The international documentary festival ZagrebDox is underway with a whole host of short and features for audiences to choose from. Here we outline some of what there is to see at this year’s Dox.
This year there are three debut films by Croatian filmmakers. In the biography category, there is Josipa, I Love You, a film that delves into the unusual relationship between the protagonist, a woman struggling with a history of sexual abuse, and the director who falls in love with his subject, thus taking on a leading role in his own cinematic debut.
In the ADU, young filmmakers category, Renata Lučić’s As Far As Our Feet Take Us is an autobiographical video diary that documents the complex relationship between the filmmaker and her mother as her family disintegrates. The maternal relationship is also examined in the film Majči, by Josip Lukić. Here, the filmmaker documents conversations with his mother over the course of several summer days in Split.

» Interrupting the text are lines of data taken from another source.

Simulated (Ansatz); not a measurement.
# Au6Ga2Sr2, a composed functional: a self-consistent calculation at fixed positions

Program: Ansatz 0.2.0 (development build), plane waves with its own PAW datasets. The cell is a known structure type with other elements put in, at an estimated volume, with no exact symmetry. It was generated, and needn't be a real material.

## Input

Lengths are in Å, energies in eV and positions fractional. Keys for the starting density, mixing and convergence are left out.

Croatian filmmaker Bojana Burnać’s My Life Without Air is in the State of Affairs category. The film follows the story of a world champion breath diver and asks the question of how committed one is to truly live.
Happy Dox features Justyne Mytnik’s short How to Become a Pope, a warm-hearted comedy about a ten-year-old Polish boy who wants to become the Pontiff, but no one is taking him seriously. Here we also have Nedžad Begović’s Everywhere, a film about an artist at the end of his life and film career, making his last film, a “small travelogue”, that he hopes will bring him creative fulfilment.
Jean-Stephane Bron’s peek behind the curtains of The Paris Opera is featured in the Musical Globe program. It offers insight into the daily lives of people working and creating before and behind the curtain of its immense stage.
The Biography Dox features the Prince and the Dibbuk, directed by Poland’s Piotr Rosołowski and Elwir Niewier. The film is described as “a cinematic journey and a search for Michał Waszyński, a mysterious Polish director and an influential personality of the European film scene.” Michael Waszynski made more than 50 films, among them, hits starring Sophia Loren and Claudia Cardinale, but his true obsession was The Dybbuk, based on an old Jewish legend.
Bernadette Tuza-Ritter’s A Woman Captured is running in the Regional Competition. This film addresses slavery in the modern age through the story of 52-year-old Marish, a servant to a Hungarian family for more than a decade. Marish receives no wages, has no identity documents, works 20 hours a day, is not allowed to leave the home without permission, has no bed to sleep on and survives on the family’s leftovers.
The same competition also features Atelier De Conversation, by Austrian director Bernhard Braunstein, about a program at Paris’ Centre Pompidou that offers French lessons to people from all over the world.
The debut feature-length documentary Chameleons by Zagreb native director currently based in Sweden, Sophie Vuković, is a “poetic study of belonging in a globalized world” and reconstructs the author’s own life journey from the Former Yugoslavia to Austria and on to Sweden. It is featured in the International Competition.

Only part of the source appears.